Saving and Exporting Models

# Save LoRA adapter only (small, ~100MB)
model.save_pretrained("my-lora-adapter")
tokenizer.save_pretrained("my-lora-adapter")

# Save merged 16-bit model (large, requires 2x VRAM temporarily)
model.save_pretrained_merged(
    "my-merged-model",
    tokenizer,
    save_method="merged_16bit",
)

# Save merged 4-bit quantized model (smallest)
model.save_pretrained_merged(
    "my-merged-4bit",
    tokenizer,
    save_method="merged_4bit_forced",
)

# Export to GGUF for Ollama/llama.cpp
model.save_pretrained_gguf(
    "my-gguf-model",
    tokenizer,
    quantization_method="q4_k_m",  # q4_k_m | q8_0 | f16 | q5_k_m
)

# Push to HuggingFace Hub
model.push_to_hub("username/my-lora-adapter", token="hf_...")
model.push_to_hub_merged(
    "username/my-merged-model",
    tokenizer,
    save_method="merged_16bit",
    token="hf_...",
)
model.push_to_hub_gguf(
    "username/my-gguf-model",
    tokenizer,
    quantization_method="q4_k_m",
    token="hf_...",
)

Common Workflows

Workflow 1: Fine-Tune on Custom Instruction Dataset

from unsloth import FastLanguageModel
from unsloth.chat_templates import get_chat_template
from trl import SFTTrainer
from transformers import TrainingArguments
from datasets import Dataset
import pandas as pd

# 1. Load model
model, tokenizer = FastLanguageModel.from_pretrained(
    "unsloth/Qwen2.5-7B-Instruct", max_seq_length=2048, load_in_4bit=True
)
model = FastLanguageModel.get_peft_model(
    model, r=16, target_modules=["q_proj","k_proj","v_proj","o_proj",
                                  "gate_proj","up_proj","down_proj"],
    lora_alpha=16, lora_dropout=0, bias="none",
    use_gradient_checkpointing="unsloth",
)

# 2. Prepare data
tokenizer = get_chat_template(tokenizer, chat_template="qwen-2.5")

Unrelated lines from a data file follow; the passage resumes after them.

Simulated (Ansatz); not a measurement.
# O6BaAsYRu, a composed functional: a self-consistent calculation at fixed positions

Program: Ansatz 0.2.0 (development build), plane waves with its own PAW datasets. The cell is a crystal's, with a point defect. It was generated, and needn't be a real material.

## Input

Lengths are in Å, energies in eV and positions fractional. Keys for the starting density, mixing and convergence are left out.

data = pd.read_csv("my_training_data.csv")  # columns: instruction, output
dataset = Dataset.from_pandas(data)

def format_fn(examples):
    convos = [
        [{"role": "user", "content": inst},
         {"role": "assistant", "content": out}]
        for inst, out in zip(examples["instruction"], examples["output"])
    ]
    return {"text": [
        tokenizer.apply_chat_template(c, tokenize=False, add_generation_prompt=False)
        for c in convos
    ]}

dataset = dataset.map(format_fn, batched=True)

# 3. Train
trainer = SFTTrainer(model=model, tokenizer=tokenizer, train_dataset=dataset,
    dataset_text_field="text", max_seq_length=2048,
    args=TrainingArguments(
        num_train_epochs=3, per_device_train_batch_size=2,
        gradient_accumulation_steps=4, learning_rate=2e-4,
        bf16=True, output_dir="outputs", optim="adamw_8bit",
    ))
trainer.train()

# 4. Export GGUF for local use with Ollama
model.save_pretrained_gguf("my-model-gguf", tokenizer, quantization_method="q4_k_m")

Workflow 2: Continued Pre-Training

from unsloth import FastLanguageModel
from trl import SFTTrainer
from transformers import TrainingArguments, DataCollatorForLanguageModeling
from datasets import load_dataset

model, tokenizer = FastLanguageModel.from_pretrained(
    "unsloth/Meta-Llama-3.1-8B",
    max_seq_length=8192,
    load_in_4bit=True,
)
model = FastLanguageModel.get_peft_model(model, r=128, lora_alpha=32,
    target_modules=["q_proj","k_proj","v_proj","o_proj","gate_proj","up_proj","down_proj"],
    use_gradient_checkpointing="unsloth",
)

dataset = load_dataset("your-domain/text-corpus", split="train")

trainer = SFTTrainer(model=model, tokenizer=tokenizer, train_dataset=dataset,
    dataset_text_field="text", max_seq_length=8192, packing=True,
    args=TrainingArguments(
        max_steps=1000, per_device_train_batch_size=1,
        gradient_accumulation_steps=8, learning_rate=5e-5,
        bf16=True, output_dir="cpt-outputs", optim="adamw_8bit",
    ))
trainer.train()

Tips and Best Practices

  • use_gradient_checkpointing="unsloth" saves an extra 30% VRAM beyond standard gradient checkpointing with no speed cost.
  • LoRA rank r=16 is a good default. Use r=32 or r=64 for harder tasks; r=8 if VRAM is critically constrained.
  • lora_dropout=0 is fastest with Unsloth’s kernels; non-zero dropout disables some optimizations.
  • optim="adamw_8bit" from bitsandbytes reduces optimizer state VRAM by ~50% with minimal quality loss.
  • Packing (packing=True in SFTTrainer) dramatically increases throughput for short sequences by concatenating examples.
  • Start with 1 epoch and evaluate before running more — overfitting on instruction data is common.
  • GGUF q4_k_m is the recommended quantization for Ollama deployment — good quality/size balance.
  • Check model.print_trainable_parameters() after adding LoRA to verify the expected parameter count.
  • Monitor GPU memory with nvidia-smi dmon or nvitop during training; OOM kills are silent on some systems.
  • Unsloth Pro (paid) adds multi-GPU support, 4x speed on H100s, and long-context training up to 1M tokens.